Seeking Happiness Can Mean Losing Time
If you set out to find happiness, you might just end up losing time. Don’t take my word for it – ask the researchers who this month published a study titled Vanishing Time in the Pursuit of Happiness.
It’s counterintuitive that actively seeking happiness might have negative effects, but it’s not an idea that’s completely new to psychologists.
A groundbreaking 2011 study raised the possibility that seeking happiness could paradoxically make people less happy because “the more people value happiness, the more likely they will feel disappointed.” In a series of studies, the researchers showed that valuing happiness made it harder for people to appreciate positive emotions.
So where does the idea of “vanishing time” fit into this?
The researchers of the more recent study on time and happiness began by pointing out that happiness can be thought of “as a goal whose pursuit ironically pulls the pursuer away from achieving it.” The more you specifically try to be happy, the harder it becomes. The researchers then asked: if people get caught up in a “never-ending pursuit of happiness,” how does that change the way they view time?
In a series of studies, the researchers then showed that being specifically focused on becoming happier tends to make people feel that they have less time available to them. This appears to be true both for people who are naturally more focused on seeking happiness and for people who are encouraged to temporarily focus more on achieving happiness.
However, the problem of “vanishing time” disappears when people believe that they have achieved happiness or that they will soon achieve it. In other words, feeling pressed for time seems to come from a process of pursuing happiness but not believing you have achieved it. If you feel that you need to become happier, you might start to wonder whether you’re running out of time to do it.
These studies can mess with your mindset a little because, after all, aren’t we all trying to achieve happiness? Isn’t that what mental health, and life for that matter, is about?
I’m by no means an expert on happiness, but the way I see it is that, as far as we can tell from current research, the problem is focusing too much on happiness in and of itself as something to be attained. It seems to me that happiness comes from a mixture of being able to enjoy life as it is and being able to set concrete goals for yourself.

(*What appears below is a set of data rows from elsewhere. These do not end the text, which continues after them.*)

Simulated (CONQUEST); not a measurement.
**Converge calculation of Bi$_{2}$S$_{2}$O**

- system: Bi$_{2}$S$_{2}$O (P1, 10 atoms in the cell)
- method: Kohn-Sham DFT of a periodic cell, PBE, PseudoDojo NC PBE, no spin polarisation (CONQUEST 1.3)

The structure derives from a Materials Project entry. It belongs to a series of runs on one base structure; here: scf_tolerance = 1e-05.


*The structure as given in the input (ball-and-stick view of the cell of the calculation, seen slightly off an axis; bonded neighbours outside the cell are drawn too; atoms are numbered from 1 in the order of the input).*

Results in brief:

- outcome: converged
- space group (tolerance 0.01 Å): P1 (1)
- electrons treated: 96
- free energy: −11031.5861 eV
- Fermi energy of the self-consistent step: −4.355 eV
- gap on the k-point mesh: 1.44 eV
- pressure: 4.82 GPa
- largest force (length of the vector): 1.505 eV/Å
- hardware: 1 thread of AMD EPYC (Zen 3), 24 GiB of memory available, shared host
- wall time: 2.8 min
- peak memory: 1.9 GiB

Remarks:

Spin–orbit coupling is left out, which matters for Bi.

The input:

But it happens as a byproduct of these things – it doesn’t happen from sitting down and saying “I’m going to try really hard to be happy now.” Thinking too much about happiness as a standalone goal might simply draw your attention to ways in which you aren’t happy. And as this new study shows, it might also lead to the conclusion that you have a set amount of time in which you need to attain happiness and that the happiness clock is ticking.